Reverse Odd Levels of Binary Tree

2415. Reverse Odd Levels of Binary Tree

Difficulty: Medium

Topics: Tree, Depth-First Search, Breadth-First Search, Binary Tree

Given the root of a perfect binary tree, reverse the node values at each odd level of the tree.

• For example, suppose the node values at level 3 are [2,1,3,4,7,11,29,18], then it should become [18,29,11,7,4,3,1,2].

Return the root of the reversed tree.

A binary tree is perfect if all parent nodes have two children and all leaves are on the same level.

The level of a node is the number of edges along the path between it and the root node.

Example 1:

• Input: root = [2,3,5,8,13,21,34]
• Output: [2,5,3,8,13,21,34]
• Explanation:
  • The tree has only one odd level.
  • The nodes at level 1 are 3, 5 respectively, which are reversed and become 5, 3.

Example 2:

• Input: root = [7,13,11]
• Output: [7,11,13]
• Explanation:
  • The nodes at level 1 are 13, 11, which are reversed and become 11, 13.

Example 3:

• Input: root = [0,1,2,0,0,0,0,1,1,1,1,2,2,2,2]
• Output: [0,2,1,0,0,0,0,2,2,2,2,1,1,1,1]
• Explanation:
  • The odd levels have non-zero values.
  • The nodes at level 1 were 1, 2, and are 2, 1 after the reversal.
  • The nodes at level 3 were 1, 1, 1, 1, 2, 2, 2, 2, and are 2, 2, 2, 2, 1, 1, 1, 1 after the reversal.

Constraints:

• The number of nodes in the tree is in the range [1, 2¹⁴].
• 0 <= Node.val <= 10⁵
• root is a perfect binary tree.

Hint:

1. Try to solve recursively for each level independently.
2. While performing a depth-first search, pass the left and right nodes (which should be paired) to the next level. If the current level is odd, then reverse their values, or else recursively move to the next level.

Solution:

We need to perform a depth-first traversal on the binary tree. The task is to reverse the node values at odd levels. A perfect binary tree means all non-leaf nodes have two children, and all leaf nodes are at the same level.

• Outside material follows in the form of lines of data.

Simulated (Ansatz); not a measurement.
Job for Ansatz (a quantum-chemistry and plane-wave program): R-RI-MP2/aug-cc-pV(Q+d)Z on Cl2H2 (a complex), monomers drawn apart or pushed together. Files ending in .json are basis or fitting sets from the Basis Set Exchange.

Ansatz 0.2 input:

We will use a DFS (Depth-First Search) approach, and on each odd level, we will reverse the node values. Below is the solution that accomplishes this.

Key Points:

• The tree is perfect, meaning it is completely balanced, and all leaf nodes are at the same level.
• Only nodes at odd levels need to be reversed. Odd levels are indexed starting from level 1 (1st, 3rd, 5th, etc.).
• A DFS can be used to traverse the tree and identify the levels of nodes. When we encounter an odd level, we swap the values of the nodes at that level.
• At each level, we traverse two child nodes: the left child and right child.

Approach:

1. Perform a depth-first traversal of the tree.
2. For each pair of nodes at the current level:
   • If the level is odd, swap the node values.
3. Recursively process the left and right children of the current node, passing the updated level information.
4. Return the root node after processing the entire tree.

Plan:

1. Start from the root node.
2. Use a recursive function dfs to traverse the tree and reverse node values at odd levels.
3. Keep track of the current level to identify odd levels.
4. Swap values at odd levels and continue the DFS traversal for the children.
5. Return the root after processing.

Solution Steps:

1. Define a recursive function dfs($left, $right, $isOddLevel):
   • left: Left child node.
   • right: Right child node.
   • isOddLevel: Boolean indicating whether the current level is odd.
2. Check if left is null. If it is, return, as there are no further nodes to process.
3. If isOddLevel is true, swap the values of left and right nodes.
4. Recursively call the dfs function for:
   • Left child of left and right child of right (next level).
   • Right child of left and left child of right (next level).
5. Start the recursion with dfs($root->left, $root->right, true) and return the root.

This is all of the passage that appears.